Data Preparation
Data Preparation
Data preparation involves applying EDA insights to identify and perform data-cleaning steps. This ensures that the data is well-structured and suitable for training an accurate model.
Handling Missing Values
Missing values can affect model performance and need to be addressed. There are two main ways to handle missing values:
Dropping Missing Data
If some rows or columns have too many missing values, they should be removed to avoid negatively impacting the model's performance.
- Use
dropna()
to remove rows with missing data. - Use
drop()
to remove specific columns.
Example:
df = df.dropna(axis=0) # Drop rows with missing values
df = df.dropna(how='all') # Drop all empty or sparse rows
df = df.drop(columns=["unneeded_column"]) # Drop specific columns
Imputing Missing Values
When columns cannot be dropped entirely, imputing missing values ensures that no crucial data is lost.
- Fill missing values with the mean, median, or mode.
- For time series, use forward-fill (previous value).
- For complex cases, apply ML-based imputation techniques.
Example:
df["age"].fillna(df["age"].median(), inplace=True) # Fill with median
df["cholesterol"].fillna(method="ffill", inplace=True) # Forward fill
Advanced Imputation
In cases where basic imputation doesn't work, advanced techniques like K-nearest neighbors or SMOTE can be used to predict missing values based on other features in the dataset.
- Use KNN imputer for more accurate imputation.
- Apply
fit_transform()
to impute missing values.
Example:
from sklearn.impute import KNNImputer
imputer = KNNImputer(n_neighbors=2, weights="uniform")
df_imputed = imputer.fit_transform(df) # Impute missing values using KNN
Removing Duplicates
Duplicates can distort model accuracy and should be removed to ensure the data is clean and reliable. .
Identifying Duplicates
Check for duplicate rows in the dataset to identify any redundancy.
- Compare across all columns or a subset.
- For time series data, check for uniqueness based on time.
Example:
duplicates = df.duplicated()
df[duplicates] # View duplicate rows
Dropping Duplicates
Removing duplicates ensures that each row in the dataset is unique and doesn't introduce bias.
- Use
drop_duplicates()
to remove identical rows. - Specify columns to check for duplicates.

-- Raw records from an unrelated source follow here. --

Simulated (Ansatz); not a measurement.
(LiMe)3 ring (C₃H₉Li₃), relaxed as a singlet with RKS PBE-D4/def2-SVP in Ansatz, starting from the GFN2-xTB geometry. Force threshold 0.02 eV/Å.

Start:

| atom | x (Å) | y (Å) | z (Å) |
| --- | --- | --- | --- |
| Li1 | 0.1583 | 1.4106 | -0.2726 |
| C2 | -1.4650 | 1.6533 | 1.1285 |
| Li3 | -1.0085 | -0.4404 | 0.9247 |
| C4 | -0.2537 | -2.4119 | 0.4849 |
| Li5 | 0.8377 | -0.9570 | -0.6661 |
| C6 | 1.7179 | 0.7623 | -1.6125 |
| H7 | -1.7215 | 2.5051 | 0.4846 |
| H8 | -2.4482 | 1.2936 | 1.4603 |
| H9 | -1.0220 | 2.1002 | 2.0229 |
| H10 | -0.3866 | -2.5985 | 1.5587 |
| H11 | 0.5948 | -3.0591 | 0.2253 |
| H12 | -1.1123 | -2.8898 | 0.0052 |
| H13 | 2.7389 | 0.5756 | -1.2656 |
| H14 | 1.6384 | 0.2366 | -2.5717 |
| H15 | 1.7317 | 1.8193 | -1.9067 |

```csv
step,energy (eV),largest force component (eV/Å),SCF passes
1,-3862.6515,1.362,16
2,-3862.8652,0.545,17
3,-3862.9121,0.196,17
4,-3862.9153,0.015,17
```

- Keep the first or last occurrence as needed.
Example:
df = df.drop_duplicates() # Remove duplicate rows
df = df.drop_duplicates(subset=["id"], keep="first") # Drop by ID
Iterative Data Cleaning
Data cleaning may need multiple iterations for best results.
- Adjust cleaning steps as data evolves.
- Reassess missing values after imputation.
- Validate processed data before model training.